Ron Reed: I’m a Christian, but I don’t do Christian theatre
Photo credit: Ryan Scramstad, Robert Salvador and Andrew Wheeler perform in Pacific Theatre's production of "The Rainmaker," directed by Ron Reed. Photo by Emily Cooper, courtesy of Pacific Theatre.
Ron Reed, Regent alumnus and founder of Pacific Theatre in Vancouver, British Columbia, talks about leadership, the arts, and what it means to put on plays that ask spiritual questions from a Christian perspective. This interview was conducted by Jason Byassee for Faith & Leadership at Duke University and is re-printed here with their permission.
When Ron Reed was preparing to graduate from Regent College in Vancouver, he asked founding President James Houston whether he should pursue work as a pastor or as an actor. He had done both well.
Regent was founded by Plymouth Brethren Christians, who have a low view of ordination and a high view of Christians’ calling to be salt and light in other professions. Houston said, “We have plenty of pastors, but we don’t have many Christian actors.”
Reed did Houston one better, founding the Pacific Theatre in Vancouver, British Columbia, in 1984. Last year, PT won more awards from the Jessie Richardson Theatre Award Society—an organization that promotes the Vancouver professional theatre community—than any other large theatre.
Reed has worked at the theatre not only as director but also as a regular actor and playwright. Jason Byassee, the Butler Chair in Homiletics and Biblical Hermeneutics at Vancouver School of Theology, spoke with him about the vibrant institutions that have made Pacific Theatre possible and how it in turn has influenced the city. The following is an edited transcript.
Q: What does Pacific Theatre’s success say about the city of Vancouver?
To make a gross overstatement, all the hippies in Canada gravitated to the West Coast. That permeates evangelicalism, too. The church is more free-spirited here. In the Prairie Provinces, I’d have run into more trouble with some of the art we’ve made. Here, we’ve not had many sermons preached against us, or outraged letters.
Regent College has had an incredible leavening effect here. In many other places, evangelical churches would have had a problem with Pacific Theatre. Regent’s stance toward the arts is not, “Oh, that’s strange; it must be bad” but rather, “Oh, that’s strange; maybe there’s something interesting here.”
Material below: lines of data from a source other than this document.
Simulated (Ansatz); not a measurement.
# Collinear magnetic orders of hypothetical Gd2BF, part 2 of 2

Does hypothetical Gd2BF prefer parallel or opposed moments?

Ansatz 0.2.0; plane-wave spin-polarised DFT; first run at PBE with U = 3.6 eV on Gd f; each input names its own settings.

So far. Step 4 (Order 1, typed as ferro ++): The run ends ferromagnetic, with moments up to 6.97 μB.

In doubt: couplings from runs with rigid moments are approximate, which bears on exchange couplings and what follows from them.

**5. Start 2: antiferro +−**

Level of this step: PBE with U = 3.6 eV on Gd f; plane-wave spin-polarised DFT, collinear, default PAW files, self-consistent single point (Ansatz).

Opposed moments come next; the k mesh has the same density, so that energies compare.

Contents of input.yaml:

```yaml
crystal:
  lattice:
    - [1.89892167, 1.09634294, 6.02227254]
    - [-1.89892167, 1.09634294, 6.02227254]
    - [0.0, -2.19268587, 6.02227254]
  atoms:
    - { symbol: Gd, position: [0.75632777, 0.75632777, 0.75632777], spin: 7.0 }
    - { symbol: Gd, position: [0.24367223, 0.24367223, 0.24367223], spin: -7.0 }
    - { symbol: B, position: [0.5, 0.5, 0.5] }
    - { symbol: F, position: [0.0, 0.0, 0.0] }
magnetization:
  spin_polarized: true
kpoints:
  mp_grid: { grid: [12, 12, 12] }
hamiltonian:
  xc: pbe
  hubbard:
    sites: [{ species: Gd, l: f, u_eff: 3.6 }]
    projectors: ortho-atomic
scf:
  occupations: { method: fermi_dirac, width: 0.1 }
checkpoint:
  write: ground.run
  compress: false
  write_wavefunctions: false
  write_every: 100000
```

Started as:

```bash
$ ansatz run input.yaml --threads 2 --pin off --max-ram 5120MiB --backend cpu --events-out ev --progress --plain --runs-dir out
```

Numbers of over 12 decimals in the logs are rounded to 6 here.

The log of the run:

My theory is that a place gets the theatre it deserves. The artistic director lives in that town, with antennae for what’s happening in the culture. An audience is then drawn to that person’s choices. If those don’t match, it isn’t going to happen.
There are other places where this could have worked, but we’d have been different. I’d have been a different person; I’d have built a different theatre. But this place drew me. I’ve often wondered what it would have been like if we’d planted someplace else. But this is the best soil.
Q: Your mission language is surprisingly specific: “Pacific Theatre exists to serve Christ in our community by creating excellent theatre with artistic, spiritual, relational, and financial integrity.” How do you hold to that without being narrow?
We’ve never said we do “Christian” theatre. That word is a bad adjective but a good noun. I readily say I’m a Christian, but we don’t do Christian theatre. We do plays that explore spiritual questions honestly from a Christian perspective.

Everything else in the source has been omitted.